Schema design question

Discussions

XML & Web services: Schema design question

  1. Schema design question (5 messages)

    Hi,

    I'm new to XML + Web Services and have been trying to use JAXB to marshal various xml data from an online source. I think I understand JAXB well enough to use it properly but am having "problems" with the schema design in general.

    I have 3 different XML files (from the same source) that I want to marshal--call them xml1, xml2 and xml3 files. xml2 is just like xml1 but with an additional element. Half of xml3 contains the same elements as xml1, with the other half entirely different. Here is an example:
    ###########################
    XML1:
    <artist>
     <album>
      <song/>
      </album>
     <album>
      <song/>
     </album>
     ...
    </artist>

    XML2:
    <artist>
     <album>
      <song/>
      <time/>
     </album>
     <album>
      <song/>
      <time/>
     </album>
     ...
    </artist>


    XML3:
    <artist>
     <album>
      <title/>
      <producer/>
     </album>
     <album>
      <title/>
      <producer/>
     </album>
     ...
    </artist>
    ############################

    Here you can see that XML2 is like XML1 but with the additional time element. XML3 is also like XML1 but with different subelements under the album element--the point being it uses the same artist root element and album subelement as that of XML1 and XML2.


    What I have done so far is to write 3 different schemas, XML1.xsd, XML2.xsd and XML3.xsd, and have JAXB generate the classes for me. My problem here is that when I need to access data from either XML1, 2, or 3 using JAXB, I always have to use package names because of the namespace conflict. For example:

    com.recordcompany.xml1.Artist artist1 = <package>unmarshal()
    com.recordcompany.xml2.Artist artist2 = <package>unmarshal()
    com.recordcompany.xml3.Artist artist3 = <package>unmarshal()

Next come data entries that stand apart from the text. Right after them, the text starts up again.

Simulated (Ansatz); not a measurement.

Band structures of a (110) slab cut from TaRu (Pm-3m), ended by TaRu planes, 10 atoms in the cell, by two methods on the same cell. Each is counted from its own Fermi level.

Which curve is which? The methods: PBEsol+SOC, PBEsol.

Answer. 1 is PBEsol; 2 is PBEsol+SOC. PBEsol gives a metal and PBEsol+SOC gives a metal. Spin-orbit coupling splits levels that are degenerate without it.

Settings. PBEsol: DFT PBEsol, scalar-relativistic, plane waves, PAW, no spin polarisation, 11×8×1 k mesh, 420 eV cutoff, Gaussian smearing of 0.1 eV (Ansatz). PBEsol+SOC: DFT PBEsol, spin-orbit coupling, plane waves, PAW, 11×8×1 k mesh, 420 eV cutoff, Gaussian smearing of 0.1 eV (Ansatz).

    This is becoming a major pain, especially with long package names. Is there a way to "properly" design the schema according to the xml data provided above, i.e. into 1 schema? The problem I'm seeing here is that since the root element and its direct subelement (artist/album) are the same throughout the xml data, I will always encounter namespace conflicts and therefore will always need to use the full package name as an identifier.

    Any help on designing this schema would be appreciated. Thanks!

    -los

    Threaded Messages (5)

  2. Schema design question[ Go to top ]

    Design one schema that covers all three XML files, with elements like "song", "title" and "producer" marked as optional.
  3. Schema design question[ Go to top ]

    Hi, Thanks for the reply.

    I considered that but doesn't making elements optional "break" the schema in terms of validating. For example, suppose I take your advice and make the elements song, title, and producer option using minOccurs="0". Now suppose all the incoming data are of type XML3. I want to make sure that each album always includes a title and a producer. With the *combined* schema, it does not always check for the mandatory elements since I just made them optional. Is there someway around this? Thanks!

    -los
  4. Schema design question[ Go to top ]

    You can make elements optional by groups rather than individual. In DTD notation, your content model for your <song> tag might be:

    <!ELEMENT album (song?,(time|(title,producer))?)>

    Or maybe:

    <!ELEMENT album (song?,time?,(title,producer))?)>

    Either way, you can't have title without producer.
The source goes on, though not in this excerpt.